Long Island: a third of state subprime foreclosures
Suffolk and Nassau counties accounted for 33 percent of subprime loans that were made in 2006 in New York State and that are now in foreclosure, according to a report to be released Friday by the Empire Justice Center, a nonprofit law firm that advocates for low-income families.
The analysis, based on data from the Federal Reserve Bank of New York, shows Long Island at the top of the mortgage crisis in the state, the Albany-based center said. The group will publicize the 80-page report, which will show foreclosure and default rates across the state and talk about solutions and the impact on minority communities.
Long Island's one-third foreclosure rate equates to 12,936 subprime loans, the report said.
At the same time, Long Island has 30 percent of all subprime loans scheduled to be reset before October 2009, according to the study of subprime loans given out in 2006.
Long Island's dubious top position can be blamed partly on "aggressive" mortgage sales here, including to borrowers who clearly could not pay, and home buyers' "overinflated" prices because they thought property values would go on rising, said Adrian Fassett, chief executive of the Economic Opportunity Council of Suffolk, a Housing and Urban Development-approved housing counselor based in Patchogue.
"When you drove around two or three years ago, on every corner there was a new mortgage broker or a new mortgage banker," he said.
Nassau and Suffolk were especially susceptible to problems because they have more homes on the market than New York City, Fassett said. When the economy weakened, the city's housing values generally did not fall as much as those on the Island, he said.
Now, many troubled borrowers want to sell their homes to pay off their mortgages, but have problems getting offers that would cover all their loan payments, housing advocates said.

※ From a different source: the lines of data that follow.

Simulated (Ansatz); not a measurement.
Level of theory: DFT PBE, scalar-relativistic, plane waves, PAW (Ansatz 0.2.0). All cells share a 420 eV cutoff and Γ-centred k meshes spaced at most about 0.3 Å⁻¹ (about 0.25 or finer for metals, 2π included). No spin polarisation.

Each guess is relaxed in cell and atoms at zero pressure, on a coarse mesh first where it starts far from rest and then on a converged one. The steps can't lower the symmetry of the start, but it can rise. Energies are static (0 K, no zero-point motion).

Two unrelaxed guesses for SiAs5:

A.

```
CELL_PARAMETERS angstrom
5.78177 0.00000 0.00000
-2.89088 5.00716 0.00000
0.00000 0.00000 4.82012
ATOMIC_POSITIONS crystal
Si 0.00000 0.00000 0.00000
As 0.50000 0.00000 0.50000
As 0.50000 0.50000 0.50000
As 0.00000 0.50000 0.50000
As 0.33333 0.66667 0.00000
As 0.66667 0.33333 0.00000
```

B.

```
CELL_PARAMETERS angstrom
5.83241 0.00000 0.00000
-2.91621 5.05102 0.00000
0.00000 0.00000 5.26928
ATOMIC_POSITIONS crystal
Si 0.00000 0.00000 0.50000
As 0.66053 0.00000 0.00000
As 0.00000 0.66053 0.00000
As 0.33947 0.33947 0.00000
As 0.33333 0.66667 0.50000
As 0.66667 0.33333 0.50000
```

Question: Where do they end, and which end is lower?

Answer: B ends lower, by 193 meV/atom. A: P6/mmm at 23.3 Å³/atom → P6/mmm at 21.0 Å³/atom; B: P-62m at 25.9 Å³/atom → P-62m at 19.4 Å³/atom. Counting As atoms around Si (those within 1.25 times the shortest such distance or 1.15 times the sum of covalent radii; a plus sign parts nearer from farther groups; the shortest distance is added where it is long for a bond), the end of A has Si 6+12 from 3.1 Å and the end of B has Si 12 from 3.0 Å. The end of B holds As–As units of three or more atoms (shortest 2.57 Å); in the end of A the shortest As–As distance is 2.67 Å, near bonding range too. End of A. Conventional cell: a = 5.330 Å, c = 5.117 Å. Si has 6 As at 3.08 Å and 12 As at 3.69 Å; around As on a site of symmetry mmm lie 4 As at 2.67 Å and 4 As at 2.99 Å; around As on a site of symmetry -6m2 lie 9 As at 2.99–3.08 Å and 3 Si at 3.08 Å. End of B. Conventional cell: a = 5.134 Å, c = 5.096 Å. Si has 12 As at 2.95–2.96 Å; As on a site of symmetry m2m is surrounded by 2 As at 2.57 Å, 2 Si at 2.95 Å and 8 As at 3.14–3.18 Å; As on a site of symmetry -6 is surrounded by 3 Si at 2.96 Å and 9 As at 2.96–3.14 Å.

Michael McHugh, vice president of the Empire State Mortgage Bankers Association, said he doesn't think Long Island's subprime foreclosure rate is unexpected, considering that the region accounts for many of the state's subprime loans.
He said Long Island's home prices went up much faster than the rest of the state, then fell faster. "When you have a larger decline, you're going to have more foreclosures quicker," said McHugh, chief executive of Continental Home Loans, a Melville-based mortgage banker.